It’s not every day that a Buddhist Rinpoche visits an artist’s studio and sums up the meaning of his art practice in one sentence. But for Phoenix-based artist Michael Marlowe, this is exactly what happened.
The story begins when a friend of Marlowe’s was helping raise funds for a Rinpoche and introduced him to Marlowe. When he visited the studio, the Rinpoche was intrigued by the canvasses propped against the walls. “In a nutshell, what he said is that I paint what he preaches. That my paintings turn the body inside out to find self,” Marlowe explains. “I thought wow, that’s so insightful. The conceptual idea of the work is all about that stuff we carry inside.”
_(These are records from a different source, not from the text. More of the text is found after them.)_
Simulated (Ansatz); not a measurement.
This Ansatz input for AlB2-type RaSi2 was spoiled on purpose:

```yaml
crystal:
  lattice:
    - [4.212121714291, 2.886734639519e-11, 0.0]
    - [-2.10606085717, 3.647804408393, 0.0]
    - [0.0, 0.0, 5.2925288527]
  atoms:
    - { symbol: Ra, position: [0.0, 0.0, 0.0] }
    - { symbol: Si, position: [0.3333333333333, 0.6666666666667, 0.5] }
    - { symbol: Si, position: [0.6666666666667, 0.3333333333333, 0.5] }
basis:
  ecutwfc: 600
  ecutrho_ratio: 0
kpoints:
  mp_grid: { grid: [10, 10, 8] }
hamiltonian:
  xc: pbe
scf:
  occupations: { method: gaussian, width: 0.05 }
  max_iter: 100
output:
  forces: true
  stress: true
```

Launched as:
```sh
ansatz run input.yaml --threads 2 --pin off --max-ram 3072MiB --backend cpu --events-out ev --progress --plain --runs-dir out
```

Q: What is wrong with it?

Marlowe grew up in a family of artists; his father was an illustrator, and a founding member of a local group called the Cowboy Artists of America. He grew up running around his father’s studio, getting early exposure to the creative world and its methods. He went to design school at the University of Cincinnati College of Design, Architecture, Art and Planning (DAAP), and did his graduate work in printmaking at Arizona State University. After graduating, he was picked up by the Elaine Horwitz Gallery, the biggest contemporary gallery in Phoenix at the time.
“Spending a lot of time in the studio, I wanted to do something more collaborative.”
Marlowe started showing extensively in Phoenix, but despite his in-depth training in the visual arts, he decided to take another direction, and went back to school to study theater. “Spending a lot of time in the studio, I wanted to do something more collaborative,” he explains. His background was always in a wide variety of creative arts, from his Bauhaus architectural studies at DAAP, to a childhood where he was raised reading extensively. “The conceptual side of my creative process comes from poetry, a turn of a phrase or the way something was expressed,” Marlowe says. “I love the playfulness of E.E. Cummings. Early on I did a series of paintings based on his Six Nonlectures at Harvard.” Many of his works still reference famous poets, such as his Danse Russe series, after William Carlos Williams.
To pursue the theater arts, Marlowe moved to LA and worked his way through the ranks to become a production designer, all the while painting in his free time. “In theatre, there is a level of commitment, where the whole team pulls together; it’s an incredible collaboration and can be really intense,” he explains. “That’s really liberating as a young studio artist, and it probably influenced the way I work now. I don’t spend a lot of time contemplating, I just get in and paint. It’s a discipline, a real studio practice.”
While Marlowe spent a number of years in LA producing, he returned to Phoenix in 2005, and has become at home working here. While Phoenix is not one of the most famous art cities, it has always had a solid artistic culture. “There was a time in the late 1980s and early ‘90s where a group of artists had studios in one area in downtown Phoenix. There was never a sense of a school of thought, but there was community, and there still is. It’s a great place to work, and an easy town to live in.”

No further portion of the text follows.